Winner is "Deepavali" written by Vidhyuth Viswanathan.
Vidhyuth lives in Maryland/USA and is a learner at Sugarloaf Elementary in Urbana. Below you will find his award-winning essay 'Deepavali'. Here Vidhyuth will tell you how this Hindu holiday is celebrated, what he enjoys most about this special celebration.
Deepavali is one of my favorite festivals of all time. Deepavali is all about food and lights. The celebrations & preparation will start up to a week before Deepavali. Deepavali day is a National Holiday in 11 countries! So many people and religions celebrate Deepavali and they celebrate it so differently.
We celebrate it for one day wearing new clothes, eating yummy sweets, lighting diyas and fireworks. Diyas are cutely decorated clay lamps, we use cotton wicks dipped in oil and light them. I like to visit the local temple during Deepavali. The temple has many different things to do such as fireworks and a big dinner after, also we share greetings and sweets!
My favorite thing about Deepavali is meeting and making friends and lighting fireworks. My favorite thing to eat during Deepavali is Murruku and Gulab Jamun. Murruku is a crunchy and savory snack. It is made of rice flour, black gram flour, butter, salt, and some spices mixed together with water and pours in a special mold and deep fry the dough. The aroma fills the air with the festive feel. The snack is so spicy yet satisfying! Gulab Jamun is a delicious, soft, juicy sweet. It is made of milk fat called mava or khova, rolled into small balls and deep fry in oil which is later soaked in sugar syrup.
Traditional wear such as sarees (women) and kurtas (men) are worn during the festival. A saree is an authentic garment made usually of cotton or silk, It is also very colorful. You drape it around your shoulder & tie it near the hip. A kurta is a colorful upper garment for men, made of cotton or silk with regional variations of form.
There are many different beliefs to celebrate Deepavali.
In Northern India, people celebrate Deepavali for Lord Rama's returned back to the kingdom after his victory over demon Ravana in a humongous yet short battle of only 13 days.
In Southern India, it is believed that Deepavali is celebrated to remember the day that Lord Krishna defeated the demon Narakasura.

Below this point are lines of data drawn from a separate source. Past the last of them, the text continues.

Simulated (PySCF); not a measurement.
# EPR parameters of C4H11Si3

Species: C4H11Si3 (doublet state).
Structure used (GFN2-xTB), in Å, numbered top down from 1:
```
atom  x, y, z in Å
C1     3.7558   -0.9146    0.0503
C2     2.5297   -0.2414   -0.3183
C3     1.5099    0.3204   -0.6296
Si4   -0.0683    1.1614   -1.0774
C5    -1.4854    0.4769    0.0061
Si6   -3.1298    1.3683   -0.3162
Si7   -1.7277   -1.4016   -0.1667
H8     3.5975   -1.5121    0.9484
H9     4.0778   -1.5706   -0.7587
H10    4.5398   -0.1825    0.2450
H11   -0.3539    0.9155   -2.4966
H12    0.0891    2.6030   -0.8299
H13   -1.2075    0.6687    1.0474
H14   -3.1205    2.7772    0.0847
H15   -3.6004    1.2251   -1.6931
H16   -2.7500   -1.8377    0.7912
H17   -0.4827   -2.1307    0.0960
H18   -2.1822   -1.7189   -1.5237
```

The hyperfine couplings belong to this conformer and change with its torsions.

Basically, the triumph of good over evil and light over darkness. In the end, Deepavali is a festival full of color, joy, delicious food and energy.
In the Age category 8 - 11 years, Vidhyuth delighted us with detailed information about the festival and why it is such a joy for him to celebrate this special event. Thank you for letting us share the joys of this colourful festival, Vidhyuth! Well done! Congratulations!